With three months of remote work under their belts, data scientists are feeling the pinch of being separated from their teams. As many have mentioned on The Data Standard’s monthly members events (sign up here!), data scientists are eager to increase collaboration, working with data engineers, analysts and business users to develop the best models and data applications. An IBM and MIT study found that data scientists “collaborate extensively, but they also perform a variety of roles and work with a range of stakeholders during different stages of a data science project workflow.”
Lockdowns have created new challenges in working together — but none that these digital natives aren’t able to embrace through the use of some very effective tools. Dailymotion, a UK-based video storage platform, is one company that has developed a strategy for efficient collaboration, developing simultaneous work tracks that ultimately come together in the end.
Collaboration and remote work tools are showing such success across the country and across industries that many of them are seeing outsized investments so that they can grow further and provide even more value: Figma and Notion each raised $50 million, and Microsoft’s Teams has surpassed 75 million daily users.

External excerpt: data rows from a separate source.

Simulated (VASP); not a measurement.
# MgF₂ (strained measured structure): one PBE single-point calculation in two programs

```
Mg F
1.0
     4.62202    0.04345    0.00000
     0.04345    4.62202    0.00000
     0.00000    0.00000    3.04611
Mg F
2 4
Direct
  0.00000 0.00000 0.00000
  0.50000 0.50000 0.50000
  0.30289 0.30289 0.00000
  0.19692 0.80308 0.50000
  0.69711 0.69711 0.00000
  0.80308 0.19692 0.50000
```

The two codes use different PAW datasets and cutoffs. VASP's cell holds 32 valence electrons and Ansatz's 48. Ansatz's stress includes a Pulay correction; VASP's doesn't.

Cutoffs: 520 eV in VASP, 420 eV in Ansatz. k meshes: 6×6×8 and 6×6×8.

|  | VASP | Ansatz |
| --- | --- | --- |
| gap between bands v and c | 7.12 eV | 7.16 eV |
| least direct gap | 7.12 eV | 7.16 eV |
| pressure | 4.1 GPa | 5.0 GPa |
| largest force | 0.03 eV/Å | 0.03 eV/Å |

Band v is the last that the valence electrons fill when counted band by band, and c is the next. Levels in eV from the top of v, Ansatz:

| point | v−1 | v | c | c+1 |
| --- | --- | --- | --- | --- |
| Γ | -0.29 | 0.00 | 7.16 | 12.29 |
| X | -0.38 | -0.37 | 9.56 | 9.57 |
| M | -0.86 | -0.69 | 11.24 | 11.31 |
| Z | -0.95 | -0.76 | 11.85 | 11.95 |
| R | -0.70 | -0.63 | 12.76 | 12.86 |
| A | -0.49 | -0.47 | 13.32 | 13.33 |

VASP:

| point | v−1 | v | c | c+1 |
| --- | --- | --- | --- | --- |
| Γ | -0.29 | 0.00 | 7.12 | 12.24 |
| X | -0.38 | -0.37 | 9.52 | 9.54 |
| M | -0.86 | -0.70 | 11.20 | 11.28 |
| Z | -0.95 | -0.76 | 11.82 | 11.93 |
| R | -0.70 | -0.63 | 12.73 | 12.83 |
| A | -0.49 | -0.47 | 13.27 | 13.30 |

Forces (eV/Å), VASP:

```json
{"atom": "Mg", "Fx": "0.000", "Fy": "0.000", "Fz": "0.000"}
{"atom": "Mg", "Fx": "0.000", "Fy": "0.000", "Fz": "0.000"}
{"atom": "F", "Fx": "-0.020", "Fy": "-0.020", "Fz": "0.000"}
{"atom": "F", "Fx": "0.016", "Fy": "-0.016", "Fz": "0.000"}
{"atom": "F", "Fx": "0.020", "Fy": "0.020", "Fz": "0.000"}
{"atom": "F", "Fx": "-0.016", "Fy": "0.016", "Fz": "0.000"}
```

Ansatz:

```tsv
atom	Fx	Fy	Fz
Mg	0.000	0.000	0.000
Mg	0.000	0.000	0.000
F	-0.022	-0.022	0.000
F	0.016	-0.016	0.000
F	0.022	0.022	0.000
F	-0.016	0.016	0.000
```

Here are three proven tools to keep teams connected and productive.
Adopting collaborative platforms. Zoom and Slack have become as de rigeur to remote work life as breathing air. Moving to the next level requires a collaborative platform. Tyler Folkman of Branded Entertainment Network uses Comet to enable remote teams to track, compare, and visualize models: It “provides a meta-machine learning platform, runnable in the cloud or on-premise/VPC, that allows data science teams to do just this: reproduce full experiments (and not just code), manage users across large distributed data science teams, and provide managers insight into team contributions and performance,” he says.
Synchronizing remote teamwork. Charting a task map to reach clearly set goals is the realm of project management software. Data science team leaders can choose from a variety of programs that enable individual and shared progress. Dan Malowany, head of deep learning Research at Allegro turns to Jira to tackle remote project management.
“In Jira’s next-gen product, you can choose either a Kanban or Scrum template. As I focus on research, I found Scrum sprints to be less of a natural fit,” he says. “I prefer to work with the Kanban template that has a roadmap tab built in. I split the team goals into epics, and appoint each researcher to an epic. The researcher, in turn, split the epic into tasks and subtasks. On the project board, I also add a ‘priority’ column to which I push tasks when urgent issues arise.”
Notion is also grabbing the attention of users across industries, including data scientists.
Making progress visible.Having shared goals is a given for high-functioning teams. But visibility into movement toward the finish line is hard when workers are physically disconnected. Pascal Bugnion, data engineer at Faculty says it’s important to share visible progress toward the finish line.
“Having a good source code manager like GitHub, GitLab or Bitbucket helps with this,” he says. “The steady flow of PRs, comments, and reviews gives a sense of motion to the team. Continuous integration pipelines running from this source code manager also increase visibility.”
Companies also turn to Airflow to keep track of data processing or model retraining pipelines. Systems of records like MLFlow are excellent tools during experimentation to keep the entire team in the loop.
The best tool of all. The secret weapon deployed by the most successful data science teams? Chitchat. Don’t make every Zoom call and Slack channel all business. Be sure to leave unstructured team time to discuss weekend plans, the latest Netflix series, and anything else to help foster camaraderie and keep the team connected at such a disconnected time. There’s nothing like finding common ground over “Tiger King.”